While residential treatment is "not required" for recovery, the auditors said, it may be a particularly important piece of the puzzle for people with more severe substance use disorders, and state-level reports have repeatedly pointed to Oregon's lack of capacity in this regard as a major barrier. But a bill proposed in this year's legislative session that would have expanded residential treatment by 311 beds at a cost of $93 million failed to gain traction.
Recommendations
Due to its focus on the financial aspects of Measure 110, auditors' final recommendations covered the things that the OHA and oversight council can do to better administer the program and track outcomes. First, they should develop a strategic plan, with specific metrics and timelines, to be presented in the upcoming legislative session — working with outside researchers if needed.
Auditors recommended that the OHA work with providers to better track specifics on staffing, expansion of services, capital projects, youth and virtual services, and the availability of culturally and linguistically-specific services.
In order to improve the grant application and review process, the auditors recommended that the OHA and oversight council work with communities and providers to identify the most critical service gaps by county in order to work toward filling those gaps. Applications should also be more clear and direct, with the review process more transparent and consistent.
Finally, the auditors said, providers should clearly detail what they intend to do with Measure 110 funds, as well as their capability and plans for providing services to clients from linguistically diverse or culturally-specific backgrounds.
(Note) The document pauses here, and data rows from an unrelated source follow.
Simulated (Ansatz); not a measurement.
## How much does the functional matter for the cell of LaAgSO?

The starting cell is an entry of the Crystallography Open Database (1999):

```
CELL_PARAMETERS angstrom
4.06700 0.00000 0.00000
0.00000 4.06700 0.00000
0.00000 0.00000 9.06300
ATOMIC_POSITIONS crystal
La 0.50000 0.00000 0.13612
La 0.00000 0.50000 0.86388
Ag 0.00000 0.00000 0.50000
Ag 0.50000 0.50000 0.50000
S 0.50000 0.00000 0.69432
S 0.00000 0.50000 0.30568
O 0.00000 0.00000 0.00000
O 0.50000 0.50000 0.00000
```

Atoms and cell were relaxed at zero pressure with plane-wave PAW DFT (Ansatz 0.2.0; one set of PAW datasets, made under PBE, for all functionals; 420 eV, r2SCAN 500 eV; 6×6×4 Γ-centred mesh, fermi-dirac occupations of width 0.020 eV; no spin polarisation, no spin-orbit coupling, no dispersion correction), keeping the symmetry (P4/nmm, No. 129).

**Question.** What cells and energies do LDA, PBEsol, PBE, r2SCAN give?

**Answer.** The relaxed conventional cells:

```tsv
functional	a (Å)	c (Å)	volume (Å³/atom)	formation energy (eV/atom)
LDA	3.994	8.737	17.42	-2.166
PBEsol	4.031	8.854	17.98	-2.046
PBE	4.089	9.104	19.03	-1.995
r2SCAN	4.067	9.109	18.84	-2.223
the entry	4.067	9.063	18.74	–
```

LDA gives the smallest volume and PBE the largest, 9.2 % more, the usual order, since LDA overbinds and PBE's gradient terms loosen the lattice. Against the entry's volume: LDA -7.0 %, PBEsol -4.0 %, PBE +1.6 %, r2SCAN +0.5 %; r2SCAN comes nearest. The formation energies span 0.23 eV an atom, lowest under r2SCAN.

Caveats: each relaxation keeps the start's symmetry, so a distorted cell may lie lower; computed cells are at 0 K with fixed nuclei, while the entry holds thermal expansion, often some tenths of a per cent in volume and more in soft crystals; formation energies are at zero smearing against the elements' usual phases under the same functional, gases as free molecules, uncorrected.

In a letter of response to the audit, OHA leaders said that they agreed with all of the recommendations and planned to address them, with deadlines ranging from the end of this year to July 1, 2025.
"State health officials appreciate the Secretary of State’s recognition of the progress that has been made in the implementation of Measure 110," OHA Behavioral Health Director Ebony Clarke said in a statement. "As the audit shows, the services Measure 110 funds play a vital role in expanding access to care in Oregon and putting more people who have substance use disorders on the road to recovery and sustaining healthier lives."
Potential upsets
Under the legislation that undergirds Measure 110, the Oregon Secretary of State's office has been operating on a set schedule to audit the program's progress. But there's a good chance that by the time the next audit is published in late 2025, the legal landscape will have changed — perhaps significantly.
Frustrated with the surge in overdoses and public signs of Oregon's addiction crisis, much of it fueled by the influx of fentanyl, there's been an increasing backlash to Measure 110's decriminalization of drugs in user quantities; not all of which distinguishes decriminalization from the other aspects of the measure.
A poll of Oregon voters published in August reported that over half of respondents would prefer to see Measure 110 repealed instead of being left alone. By an even larger margin, 64%, respondents supported a return of criminal consequences for drug possession.
Since then, a well-heeled group calling itself the Coalition to Fix and Improve Ballot Measure 110 has proposed two potential ballot measures that organizers said they will distribute if lawmakers do not act quickly enough to amend the law. Both proposals would recriminalize drugs, albeit with more offramps for treatment than existed prior to Measure 110, and would criminalize public drug use. One of them would also radically overhaul how Measure 110 funding is administered and distributed.
Meanwhile, lawmakers in Salem have been gathering testimony in order to determine what the legislature should do to address Oregon's addiction crisis — including potential changes to the law under Measure 110. It's too early to tell what will emerge from that bipartisan committee.